Building an Automated CI/CD NetDevOps Pipeline for ArcOS EVPN/VXLAN Fabric with Gitlab and Ansible

Introduction

With the rapid growth in network traffic, network operations teams need to find a way to keep their infrastructure agile and robust. Long gone are the days of network changes taking days or weeks to complete. The best way to meet these ever-changing business requirements is to pair a network operating system (NOS) that has automation as one of its foundational principles, along with a robust network automation framework. In this blog, I will walk you through setting up an entire network automation pipeline utilizing Ansible and GitLab to provision an ArcOS EVPN VxLAN fabric.

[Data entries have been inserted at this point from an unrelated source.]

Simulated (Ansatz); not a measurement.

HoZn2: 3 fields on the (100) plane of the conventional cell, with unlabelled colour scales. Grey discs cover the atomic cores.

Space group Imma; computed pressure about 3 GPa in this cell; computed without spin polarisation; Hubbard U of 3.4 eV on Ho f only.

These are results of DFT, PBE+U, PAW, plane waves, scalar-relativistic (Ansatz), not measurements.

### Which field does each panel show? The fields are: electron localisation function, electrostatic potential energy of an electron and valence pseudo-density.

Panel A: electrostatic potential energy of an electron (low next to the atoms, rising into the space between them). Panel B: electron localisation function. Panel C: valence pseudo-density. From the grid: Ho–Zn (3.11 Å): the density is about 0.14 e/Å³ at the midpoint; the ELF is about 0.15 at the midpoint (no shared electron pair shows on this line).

Automation Framework Attributes

Before we jump into the set of tools needed to make operator workflows more dynamic, it is good to define a core set of attributes that any useful automation framework should have:

Simple – must be useable and easy to learn for all members of the network team
Scalable – must be able to support an entire network domain
Repeatable – each process should be streamlined for operators and produce consistent results
Efficient – should significantly remove errors seen when humans are configuring devices via legacy CLI practices

DevOps to NetDevOps

The good news is that those above goals are not unique to scaling and building robust network architectures. These are similar goals that were top of mind when the DevOps methodology and culture started to take hold in IT organizations. The culture shift that DevOps requires – increased communication among teams, ability to iterate quickly, automate testing, making process replicable (to name a few), are the exact same principles that network operators need to embrace to successfully migrate to this new automated paradigm. To pair with that culture change, NetDevOps also employs the following concepts

Infrastructure as Code (IaC) — This is the process of managing and provisioning all types of infrastructure through definition files stored in a central location – a single source of truth. Traditionally, network changes had to be done manually and individually. Abstracting configurations into a machine-readable form, or “code”, allows the operator to reuse and repurpose configurations allowing for more efficient usage of network resources.
Testing — Leveraging VMs and containers, operators can build topologies that mirror production networks, then use these topologies for testing and verification of the proposed configuration changes.
Automation Toolsets — There has been considerable investment from all the open-source DevOps toolsets (Ansible, Puppet, Chef, Salt) to support network infrastructure changes. Network operators can benefit from using these hardened tools to handle all the underlying connection requirements, allowing for more focus on transforming their configurations into re-usable data models.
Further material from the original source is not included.